I’m starting to think that maybe the Right Thing is for CStr(ing) to insist on being UTF-8, in the same way that str(ing) do. The only difference between CStr and str would be that CStr is guaranteed nul-terminated and its len() may be O(n); conversely str is not guaranteed nul-terminated, may contain internal U+00000000, and its len() is O(1).
This also clarifies the difference between CStr and OsStr. An OsStr's job is to faithfully round-trip whatever nonsense we got from the operating system, and that means it is in an uncertain encoding. It may even be in more than one encoding (consider the perfectly valid, as far as a Unix kernel is concerned, pathname /Пользователей/暁美 ほむら/זֹהַר.pdf where the first component is encoded in KOI8-R, the second in EUC-JP, and the third in ISO-8859-8). Conversions to printable strings have to be checked. It seems likely that nul-termination will also in practice be part of OsStr's contract, since most of the APIs it would be used with do in fact take nul-terminated strings, but it might be convenient to not make that part of the official API contract; if nothing else, a hypothetical future all-Rust OS would maybe like to equate OsStr with str.

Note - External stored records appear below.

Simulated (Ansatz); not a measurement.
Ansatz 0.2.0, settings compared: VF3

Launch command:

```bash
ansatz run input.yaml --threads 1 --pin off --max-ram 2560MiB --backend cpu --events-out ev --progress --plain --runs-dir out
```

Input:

(Is it feasible, I wonder, to make OsStr be UTF-16 on Windows? That would mesh well with a strict policy of using only the W interfaces.)
I agree that, at least for now, it makes sense to relegate legacy encoding support to crates.
While I agree that the wchar.h interfaces in particular should never be used, I hesitate to say that none of the components of libc that may perform locale-aware text processing should be used from Rust. The exception that comes to mind is getaddrinfo with AI_IDN; bypassing libc’s name resolver is a Bad Plan for most programs, and so is reimplementing IDNA, but AI_IDN works from the active locale. (I might propose AI_UTF8 to the glibc people.)
No argument from me there, either.
I don’t remember for sure, but yes, that sounds right. It was a long time ago and it was also very poorly documented.